Friday, January 9, 2009

Five Little Peppers and How They Grew

All right.  This is hard to admit.  Yes, I read this.  This book was in a big pile of books that mom and dad brought out to Oregon in hopes of getting some cash from them at Powell's.  These books came from Erik's old room, my old rejects, my grandfather's stacks of books, and things Dad was either tired of rereading or thought was tripe to begin with.  

This book came from the stack of "bought once from the school book club or secret santa shop and never read" books that filled at least one giant plastic tub, and probably more.  Now, I have a thing about books in that I find value in anything that was given the time and respect of publishing.  So, I assume if it's bound it might have some worth, and therefore I have a hard time just dumping a book if I'm not sure it's not something I'm going to want to read over and over.  (Those are the only books I buy... the ones I like to read over and over... and a few that I think look awfully intelligent sitting on my bookshelves- those I've never read, but it looks awful impressive when I own "The Complete Shakespeare" or something pretentious like that.)  Anyway, I had never read this book and didn't know if it was one of those cute ones that I would like if I were 25 years younger, my fabled future offspring might enjoy, etc, etc, besides, it was billed as one of those "classic tales", and we can't discard a classic tale, right?

Wrong.  I read it- very quickly- and decided that some classic tales lose their charm faster than others.  (Funny that this book is now being sold with "charm.)  It wasn't the worst book I ever read, but come on... five poor little moppets meet by chance a spoiled rich kid who overcomes his selfishness and they all live happily ever after in a big giant mansion?  Oh, and the oldest girl by chance discovers walking down the street the spoiled little rich kid's uncle, who also happens to be the long-lost cousin of the munchkins' mother, which means- hurrah!- that they are all related to each other, except for spoiled rich kid (related only by marriage), which leaves the door open for rich kid and oldest girl to be married one day... which is not-so-subtly hinted at during their first ever meeting.  (They are TWELVE YEARS OLD.)  

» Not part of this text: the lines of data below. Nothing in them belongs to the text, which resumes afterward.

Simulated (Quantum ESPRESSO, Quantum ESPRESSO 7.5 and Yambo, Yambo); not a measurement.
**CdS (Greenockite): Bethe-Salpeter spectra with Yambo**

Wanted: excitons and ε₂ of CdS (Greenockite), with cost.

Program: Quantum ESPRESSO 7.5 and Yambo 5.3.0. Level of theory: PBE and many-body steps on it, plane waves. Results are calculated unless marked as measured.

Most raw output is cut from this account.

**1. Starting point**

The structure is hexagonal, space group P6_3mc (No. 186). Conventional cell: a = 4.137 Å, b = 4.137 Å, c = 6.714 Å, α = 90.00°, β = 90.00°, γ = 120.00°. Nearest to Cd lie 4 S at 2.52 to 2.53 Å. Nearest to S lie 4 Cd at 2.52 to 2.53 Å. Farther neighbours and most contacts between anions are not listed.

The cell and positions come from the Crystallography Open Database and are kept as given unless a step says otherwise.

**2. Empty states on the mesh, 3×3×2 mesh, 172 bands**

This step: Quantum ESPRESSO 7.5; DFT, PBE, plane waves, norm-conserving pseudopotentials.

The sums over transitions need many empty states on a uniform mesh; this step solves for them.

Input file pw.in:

Now, I'm not saying it's bad.  It's cute, in its own way.  But really, that's all it is- cute.  Come on.  There's a dog named Prince and everybody's name is endeared by adding "sie" to the end- i.e. "Bensie," "Mamsie," "Phronsie," (PHRONSIE)? and let's not forget Jasper, who becomes "Jappy."  How incredibly PC.  So anyway, a little too cutesy for me, and this is going in the garage sale/Powell's pile.  But it's not entirely without worth- you can read this aloud to your three-year-old, when they're sick with fever and won't remember you doing so.